When Sam McKnight was looking at colleges to attend, his coach at Ginn Academy, an all-boys public school in Cleveland, told him Ohio University was split in terms of race.
“I really didn’t even know about it (Ohio),” McKnight said. “My coach told me it was like 50-50.”
Well, not exactly.
In Spring Semester 2016, 4.87 percent of 38,651 enrolled students were black. Those low numbers are expected, particularly because Ohio is a predominantly white institution (PWI).
But McKnight and other black players on the football team were not concerned about coming to a campus that didn't have a lot of people who looked like them.
Despite the potential challenges of being a black student-athlete at a predominantly white school, McKnight and others on the team have adjusted well.
"It's not really different to me," McKnight said.
Javon Hagan, a native of Jacksonville, Florida, wasn’t worried about going to college in Athens, a markedly less diverse area than his hometown.
He was just focused on playing football for Ohio and receiving a good education. He didn’t want to dwell on the lack of diversity in town. And as a noticeable figure, he didn’t want to worry about the parties or bars on Court Street, either.
A member of Omega Psi Phi, a predominantly black fraternity on campus, Hagan has good distractions around him: his fraternity, and most importantly, his football team.
“On weekends, I’m never here in Athens,” Hagan said. “I just leave. I either go to Columbus or go to Cleveland with my fraternity brothers.”
Though Hagan has obligations outside of playing football, his place on the team is important. The Bobcats are more diverse than the university. Despite the low number of black students on campus, black players on the team aren’t uncomfortable, nor is anyone else on the team, for that matter.

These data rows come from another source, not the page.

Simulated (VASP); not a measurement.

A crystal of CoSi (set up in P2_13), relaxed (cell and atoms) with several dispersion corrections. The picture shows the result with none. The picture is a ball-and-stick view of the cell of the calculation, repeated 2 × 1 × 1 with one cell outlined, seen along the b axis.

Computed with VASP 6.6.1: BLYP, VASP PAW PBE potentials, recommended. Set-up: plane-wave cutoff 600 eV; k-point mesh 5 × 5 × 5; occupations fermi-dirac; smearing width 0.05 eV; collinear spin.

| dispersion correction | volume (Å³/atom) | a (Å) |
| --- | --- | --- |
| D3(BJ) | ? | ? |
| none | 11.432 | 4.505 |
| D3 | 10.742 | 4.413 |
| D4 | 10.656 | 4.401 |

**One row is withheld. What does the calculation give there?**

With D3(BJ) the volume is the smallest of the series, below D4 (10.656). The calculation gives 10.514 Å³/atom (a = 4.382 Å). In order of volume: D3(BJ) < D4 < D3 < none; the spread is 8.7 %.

Because for the most part, players on the team hang out with one another.
“Rarely unless they’re in class, they’re pretty much with their team,” wide receivers coach Dwayne Dixon said. “And which their team is pretty diverse.”
With the team’s diversity, the players aren’t shocked. When the players are with their teammates, they feel comfortable, their race not being noticed.
One way the Bobcats have eased the transition for all players — not just black players or other players of color — is by creating a unity council. Each position group selects two players to act as leaders. The leaders help new players adjust and tell them the team’s core values and expectations. The unity council helps the team maintain its cohesiveness.
As the unity council helps keep the team together, Ohio also focuses on making recruits feel welcome. The Bobcats haven’t struggled to persuade black players to come to a school that isn’t as diverse as some of their hometowns.
“The guys who want to have success, you go where you can have success and got a chance to get on the field,” Dixon said.
When Ohio was recruiting freshman wide receiver Cameron Odom, Odom wasn’t concerned about the school’s lack of diversity. He felt like he belonged.
“We all treat each other like we’re the same color,” Odom said. “We’re brothers, so you never get any of that diversity mix within the team.”
Though players like Odom and Hagan enjoy the unity of their team, life on campus is different.
Sure, the football players can be together on campus, too, but at some point, even teammates have to break away from each other. That’s why Hagan is never here on weekends. If he stays, he could be distracted, potentially succumbing to the party culture.
He doesn’t want to have to deal with drunken people on Court Street.
“You never know what could happen if someone was to just throw up on you or something like that,” Hagan said. “You never know how you would react.”
As a football player, he knows that people pay more attention to him and others on the team. Skin color does not matter in situations where a football player is out on a Saturday night.
They aren’t regular college students. Most regular college students can drink whenever and not receive criticism. But athletes are criticized if they drink at all.
“If I’m, like, out somewhere at a party, I can’t be acting crazy and everything,” defensive lineman Keith Key said. “I can’t be acting crazy in public because everybody knows ‘oh, that’s a football player.’ ”
Key is a member of Omega Psi Phi as well, and part of his adjustment involves being active in black student organizations.
When he’s not with his team, he’s not trying to indulge in the party culture, either.
“It’s really good to be involved with the black people here because you don’t want to get too involved in the modern culture,” Key said.
The black student organizations on campus are in place so marginalized groups are properly represented. The organizations exist so black people and other minorities have a voice on campus.
Hagan said Omega Psi Phi recently had a women’s appreciation event. The fraternity is also hosting an event April 17 called “Men of Black Excellence,” which will award black men who are succeeding in the classroom.
The adjustment the black players have made isn’t something to ignore, but it’s also not something to dwell on.
Playing football and achieving in the classroom is Hagan’s and others' main focus. But players like Hagan are also concentrating on not losing focus in a college town that is full of distractions.
Being black only matters to a point.
“You gotta be able to adapt to the circumstances if you want to have success in your life,” Dixon said. “Everything is not going to be the way you always thought it would be.”